LIS 2D (Skiing)
DP:
DP[i][j] = max(DP[i-1][j],DP[i+1][j],DP[i][j-1],DP[i][j+1]) + 1
if map[i][j] > map[x][y] && (x,y) in the map
#include<iostream>
using namespace std;
const int Max = 105;
int row, col;
int map[Max][Max]; // 记录c++图各点的高度。
int dp[Max][Max]; // 记录以各点为起点的最长下降路径的长度。
int dfs(int r, int c)
{
if(dp[r][c] != 0)
return dp[r][c]; // 若dp[r][c]不为0,则表示它已被访问。
int max = 1;
if(r + 1 <= row && map[r][c] > map[r + 1][c])
{
int len = dfs(r + 1, c) + 1;
if(len > max)
max = len;
}
if(r - 1 >= 1 && map[r][c] > map[r - 1][c])
{
int len = dfs(r - 1, c) + 1;
if(len > max)
max = len;
}
if(c + 1 <= col && map[r][c] > map[r][c + 1])
{
int len = dfs(r, c + 1) + 1;
if(len > max)
max = len;
}
if(c - 1 >= 1 && map[r][c] > map[r][c - 1])
{
int len = dfs(r, c - 1) + 1;
if(len > max)
max = len;
}
return map[r][c] = max;
}
int main()
{
int i, j;
cin >> row >> col;
for(i = 1; i <= row; i ++)
for(j = 1; j <= col; j ++)
cin >> map[i][j];
int ans = 0;
memset(dp, 0, sizeof(dp));
for(i = 1; i <= row; i ++)
for(j = 1; j <= col; j ++)
{
dp[i][j] = dfs(i, j); // 用记忆化搜索求出dp[i][j],同时也求出了其路径上的dp[x][y]。
if(dp[i][j] > ans)
ans = dp[i][j];
}
cout << ans << endl;
return 0;
}
Sort + DP
Set a dp matrix that each elements in it is 1 at first.

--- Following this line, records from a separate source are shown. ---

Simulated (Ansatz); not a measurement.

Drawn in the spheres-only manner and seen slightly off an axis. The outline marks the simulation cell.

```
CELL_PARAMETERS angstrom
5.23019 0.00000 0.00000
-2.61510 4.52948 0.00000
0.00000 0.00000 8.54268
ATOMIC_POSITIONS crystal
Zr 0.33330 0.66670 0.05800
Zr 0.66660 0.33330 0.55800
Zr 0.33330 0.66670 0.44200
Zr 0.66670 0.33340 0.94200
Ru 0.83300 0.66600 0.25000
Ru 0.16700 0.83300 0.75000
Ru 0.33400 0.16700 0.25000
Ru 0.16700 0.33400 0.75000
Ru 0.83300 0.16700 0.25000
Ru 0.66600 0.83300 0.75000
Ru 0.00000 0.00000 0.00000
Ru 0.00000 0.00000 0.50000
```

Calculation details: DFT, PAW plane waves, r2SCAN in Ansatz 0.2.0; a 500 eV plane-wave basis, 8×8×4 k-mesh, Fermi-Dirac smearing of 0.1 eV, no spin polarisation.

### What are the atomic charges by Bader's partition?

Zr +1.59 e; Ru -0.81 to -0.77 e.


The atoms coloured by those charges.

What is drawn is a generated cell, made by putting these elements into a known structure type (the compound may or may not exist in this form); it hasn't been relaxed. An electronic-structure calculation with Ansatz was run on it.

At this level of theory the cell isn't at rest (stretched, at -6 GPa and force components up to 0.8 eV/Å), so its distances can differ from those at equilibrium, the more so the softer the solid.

Then put the matrix into a M x N array (Structure is Point (x, y, height)). Sort the array by height and loop once from high to low. In each point, get its 4 around points:
if(point[i][j] > point[i - 1][j] && dp[i - 1][j] < dp[i][j] + 1)
dp[i - 1][j] = dp[i][j] + 1;
if(point[i][j] > point[i][j - 1] && dp[i][j - 1] < dp[i][j] + 1)
dp[i][j - 1] = dp[i][j] + 1;
if(point[i][j] > point[i + 1][j] && dp[i + 1][j] < dp[i][j] + 1)
dp[i + 1][j] = dp[i][j] + 1;
if(point[i][j] > point[i][j + 1] && dp[i][j + 1] < dp[i][j] + 1)
dp[i][j + 1] = dp[i][j] + 1;
Then loop the dp matrix once and find the max value.